In this mode, the number of storage instances will be limited to 10 and compute instances will be limited to 65.
Important: This profile uses temporary storage (NVMe), which offers high performance and low latency for data-intensive workloads. However, the data that is stored in this mode is volatile and can be lost if the instance is stopped or terminated. Therefore, it is recommended to take frequent backups.This profile must not be used for long-term storage or if the data is not backed up elsewhere.
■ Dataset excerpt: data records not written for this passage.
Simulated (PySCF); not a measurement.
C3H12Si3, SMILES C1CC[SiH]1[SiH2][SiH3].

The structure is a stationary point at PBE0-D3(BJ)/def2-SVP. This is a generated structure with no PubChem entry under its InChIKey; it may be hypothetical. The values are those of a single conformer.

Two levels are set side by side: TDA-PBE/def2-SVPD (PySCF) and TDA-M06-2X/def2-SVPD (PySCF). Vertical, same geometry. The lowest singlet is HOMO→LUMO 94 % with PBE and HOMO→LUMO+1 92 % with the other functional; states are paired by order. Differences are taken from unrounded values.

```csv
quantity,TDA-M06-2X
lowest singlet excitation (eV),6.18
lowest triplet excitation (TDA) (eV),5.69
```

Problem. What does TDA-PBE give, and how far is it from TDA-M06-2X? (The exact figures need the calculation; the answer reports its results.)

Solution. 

- Throughput-Advance-Persistent-Storage: This profile uses a single availability zone with
persistent storage, which means that the file system device retains data after the instance is
stopped. This mode is meant for storage capacity rather performance; the number of storage instances
are limited to 64, compute instances is limited to 65. This profile offers these disk types to
choose from:
Standard_LRS
,StandardSSD_LRS
,Premium_LRS
, andPremiumV2_LRS
.Important: When you choose this profile, the file system is configured in such manner that the data is not replicated, only the metadata gets replicated across the instances. - Balanced: This profile uses multiple (3) availability zones to deploy the IBM Storage Scale cluster into. In this mode, the number of storage
instances will be limited to 64. It offers a choice of disk types
Standard_LRS
,StandardSSD_LRS
,Premium_LRS
, andPremiumV2_LRS
.Important: The IBM Storage Scale file system will be configured in such a way that data and metadata will be replicated across availability zones.Instances will be spread across first 2 availability zones opted in the selection, and the tie-breaker instance will be provisioned in 3 availability zones provided during the selection.? Tuning profile: [Use arrows to move, type to filter, ? for more help] Throughput-Performance-Scratch-Storage > Throughput-Performance-Persistent-Storage Throughput-Advance-Persistent-Storage Balanced
Determining your performance, scalability, data availability, and data protection requirements
Before deploying the IBM Storage Scale cluster, it is important to understand your requirements in terms of performance, scalability, data availability, and data protection. These criteria determine what Azure instance types to use for the storage nodes, computes as well as what elastic block store types should be used.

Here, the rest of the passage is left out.